How friends and family can help.

Wanting to have a child, but not being able to, can be extremely hard for those who experience it. The loss they face, while not necessarily visible to others, is real and significant – they are experiencing a type of grieving for a life they may never have. This grief can be very intense and may last a few years, or even a whole lifetime.

While you may not completely understand the pain your friend or family member is going through you can still be a great support to them. If you know someone who is currently walking through the challenge of infertility, it can be difficult to know what to do or say to best support them.

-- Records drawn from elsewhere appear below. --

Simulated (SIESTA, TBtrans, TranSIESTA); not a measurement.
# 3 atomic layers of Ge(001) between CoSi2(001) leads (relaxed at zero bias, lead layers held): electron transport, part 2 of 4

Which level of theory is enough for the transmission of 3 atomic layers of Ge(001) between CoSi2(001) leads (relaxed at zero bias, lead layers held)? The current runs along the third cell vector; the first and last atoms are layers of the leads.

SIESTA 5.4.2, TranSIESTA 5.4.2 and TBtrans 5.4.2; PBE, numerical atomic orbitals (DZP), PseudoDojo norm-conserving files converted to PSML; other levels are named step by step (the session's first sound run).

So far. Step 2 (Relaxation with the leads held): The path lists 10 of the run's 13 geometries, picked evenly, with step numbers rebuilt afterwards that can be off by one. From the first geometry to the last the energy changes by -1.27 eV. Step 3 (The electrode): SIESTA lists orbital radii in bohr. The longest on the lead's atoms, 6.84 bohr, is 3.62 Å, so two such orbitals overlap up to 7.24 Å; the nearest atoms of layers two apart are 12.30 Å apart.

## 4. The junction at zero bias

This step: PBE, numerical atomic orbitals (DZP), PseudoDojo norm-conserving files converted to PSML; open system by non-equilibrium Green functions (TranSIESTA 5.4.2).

Here are twelve top tips that can help:

  1. If you don’t know what to do or say, ask them. Let them know you’re there for them, acknowledge that infertility is hard, and ask them what they would find most helpful.
  2. Don’t assume they don’t want to be around children. Different people have grief triggered by different experiences. It’s often seeing someone pregnant that is the hardest sight to bear.
  3. Share pregnancy announcements sensitively. If you’re good friends with someone struggling with infertility, and you or your partner are expecting, think about telling them first privately, and maybe by text message rather than face-to-face – it will help them get their emotions sorted out so that they can express their joy for you when it goes public.
  4. Don’t try to solve their problem for them. You don’t need to ask, ‘Have you thought of adoption, IVF, hormone treatment, just relaxing?’ Or any other suggestion. Yes, they have.
  5. Still include them. Invite them to events such a baby-showers, baptisms and children’s birthday parties, but be sensitive about it and let them know that you understand if they’d prefer not to come.
  6. Be aware of your conversation. Don’t constantly talk about your own or other people’s children, or child-related topics that will make it difficult for them to join in with.
  7. Be brave. Ask them how they’re doing from time to time, but recognise they may not always want to talk about it.
  8. Don’t ask for all the details of their situation. It can be very difficult for someone to talk about infertility issues, so respect their privacy and let them decide how much they are willing to share.
  9. Let them know that you’re thinking about them. Certain times can be more difficult than others – Mother’s Day or Christmas for example. A simple message or card that expresses your understanding of their situation will let them know they are not forgotten about.
  10. Be sensitive with your adult children. If you are a parent of someone facing infertility, don’t add pressure to their circumstances by talking about your own desire to become a grandparent. While you may be experiencing your own grief about not having grandchildren, the sadness they feel about their situation is already significant, and won’t be helped if they also feel responsible for your grief.
  11. Look out for them in social situations. Be ready to change the subject if the conversation is starting to get awkward. Infertility can feel very isolating, so it will be a great relief to know that you are looking out for them and that you recognise some of the difficulties they face.
  12. Plan events where you can go out and have fun together. Let them know that you really value their friendship and enjoy their company. Infertility can be a long and painful journey, and so having times of fun where they can forget about their current circumstances can be a great support.

In whatever way you support someone who is facing issues of infertility, knowing that you care and are trying to understand their situation will go a long way in helping your friend of family member to feel loved and valued. Your support to them will make a world of difference!